CPJ urges Sri Lankan ambassador to investigate attacks

New York, March 6, 2009–A delegation from the Committee to Protect Journalists met yesterday with the Sri Lankan Ambassador to the United States and called for a comprehensive and transparent investigation into a series of recent attacks against the press that may have involved government forces. 

Citing the independence of the Sri Lankan judiciary, Ambassador Jaliya Wickramasuriya said he was unable to offer any assurances about the scope of the investigation. “The government of Sri Lanka is perturbed by threats against media workers and especially repulsed by the alleged attacks on media workers,” the ambassador told the delegation. “The government in no way condones or endorses any such attacks.” He said that the attacks on journalists may have been perpetrated by “terrorists” seeking to embarrass the government.
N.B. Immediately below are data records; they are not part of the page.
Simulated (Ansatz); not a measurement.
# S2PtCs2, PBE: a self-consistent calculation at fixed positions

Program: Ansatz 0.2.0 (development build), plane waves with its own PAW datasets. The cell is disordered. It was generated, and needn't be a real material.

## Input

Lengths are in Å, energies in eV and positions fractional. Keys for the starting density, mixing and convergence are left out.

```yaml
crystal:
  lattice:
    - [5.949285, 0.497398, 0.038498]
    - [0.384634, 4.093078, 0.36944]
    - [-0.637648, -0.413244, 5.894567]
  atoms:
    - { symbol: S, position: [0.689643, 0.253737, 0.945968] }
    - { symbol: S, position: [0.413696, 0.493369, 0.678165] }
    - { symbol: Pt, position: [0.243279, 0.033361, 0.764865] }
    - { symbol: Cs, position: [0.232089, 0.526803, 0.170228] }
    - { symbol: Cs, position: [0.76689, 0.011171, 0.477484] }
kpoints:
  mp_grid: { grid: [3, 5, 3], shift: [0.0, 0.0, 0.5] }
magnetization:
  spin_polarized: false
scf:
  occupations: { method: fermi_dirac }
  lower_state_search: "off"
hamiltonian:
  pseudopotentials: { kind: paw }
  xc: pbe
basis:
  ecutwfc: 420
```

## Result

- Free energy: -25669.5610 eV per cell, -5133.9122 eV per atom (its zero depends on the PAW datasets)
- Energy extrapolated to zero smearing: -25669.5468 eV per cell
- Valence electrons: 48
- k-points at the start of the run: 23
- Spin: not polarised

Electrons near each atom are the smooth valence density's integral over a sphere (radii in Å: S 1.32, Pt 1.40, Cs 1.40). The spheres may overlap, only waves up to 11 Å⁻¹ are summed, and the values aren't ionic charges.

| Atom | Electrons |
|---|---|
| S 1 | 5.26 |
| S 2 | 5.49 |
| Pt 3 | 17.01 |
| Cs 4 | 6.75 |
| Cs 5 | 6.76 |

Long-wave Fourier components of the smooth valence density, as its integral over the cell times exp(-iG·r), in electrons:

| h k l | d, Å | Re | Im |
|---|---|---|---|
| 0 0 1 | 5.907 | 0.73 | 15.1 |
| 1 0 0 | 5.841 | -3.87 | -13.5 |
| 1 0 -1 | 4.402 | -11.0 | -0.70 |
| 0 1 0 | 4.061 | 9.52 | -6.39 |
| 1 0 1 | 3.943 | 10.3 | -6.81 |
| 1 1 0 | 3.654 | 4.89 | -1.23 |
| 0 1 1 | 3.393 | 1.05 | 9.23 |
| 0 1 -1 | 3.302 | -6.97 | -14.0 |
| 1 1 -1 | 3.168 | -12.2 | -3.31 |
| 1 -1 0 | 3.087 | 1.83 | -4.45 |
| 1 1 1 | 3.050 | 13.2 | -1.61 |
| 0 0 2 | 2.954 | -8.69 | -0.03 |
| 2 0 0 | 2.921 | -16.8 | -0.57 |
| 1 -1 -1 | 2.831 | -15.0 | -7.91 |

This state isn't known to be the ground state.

“While we appreciate the opportunity to convey our concerns directly to the ambassador and his staff, we hoped to emerge from the meeting with assurances of a robust and vigorous investigation into these appalling crimes,” said CPJ Executive Director Joel Simon. “We were disappointed not to receive any such assurance.”

The worst attack came on January 8, when the editor-in-chief of The Sunday Leader, Lasantha Wickramatunga, was killed in his car on his way to work. CPJ produced a special report, “Failure to investigate,” detailing this assault and others after a trip to Colombo at the end of January.

“There has been impunity for those who attack journalists in Sri Lanka, and there have been attempts to intimidate and silence critics of the government,” Bob Dietz, CPJ Asia program coordinator, told Wickramasuriya. “Journalists who are critical should not be targeted as part of the government’s military objective.”

CPJ highlighted three specific cases that need urgent attention:

  • Tamil journalist J.S. Tissainayagam will have spent a year behind bars as of March 7, and is facing implausible terrorism charges.
  • Nadesapillai Vithyatharan, the editor of two Tamil-language papers, was detained February 27 for alleged contact with the suicide bombers who attacked Colombo by plane on February 20.
  • Iqbal Athas, the Sri Lankan Sunday Times‘ defense columnist and a former CPJ award winner, has been under constant harassment, and has been in and out of the country for months, fearing for his life.

CPJ also raised concerns about a consistently high level of violence toward journalists that rose in January with three incidents, and the ongoing restrictions on reporting:

  • A bomb attack on Sirasa TV’s main control room on January 6.
  • The murder of prominent opposition editor Lasantha Wickramatunga by an eight-man hit squad on January 8.
  • The beating of a pro-government editor, Upali Tennakoon, by four men on January 23, which resulted in severe injuries and his fleeing the country.
  • Restrictions on access to the north and east, where a humanitarian disaster is unfolding. The government routinely denies journalists access because of security concerns.

The CPJ delegation included board members Andrew Alexander, David Marash, Clarence Page, and Mark Whitaker in addition to Joel Simon, CPJ’s executive director, and Washington Representative Frank Smyth. Marash posted a blog entry about the meeting on CPJ’s Web site.

According to CPJ’s records, since Rajapaksa took high office in Sri Lanka, eight journalists have died of what CPJ considers to be premeditated murder. No one has been brought to trial in any of these cases, according to CPJ research.

Dietz testified about the threats to the Sri Lankan media in front of a Senate subcommittee on the Middle East and South Asia on February 24.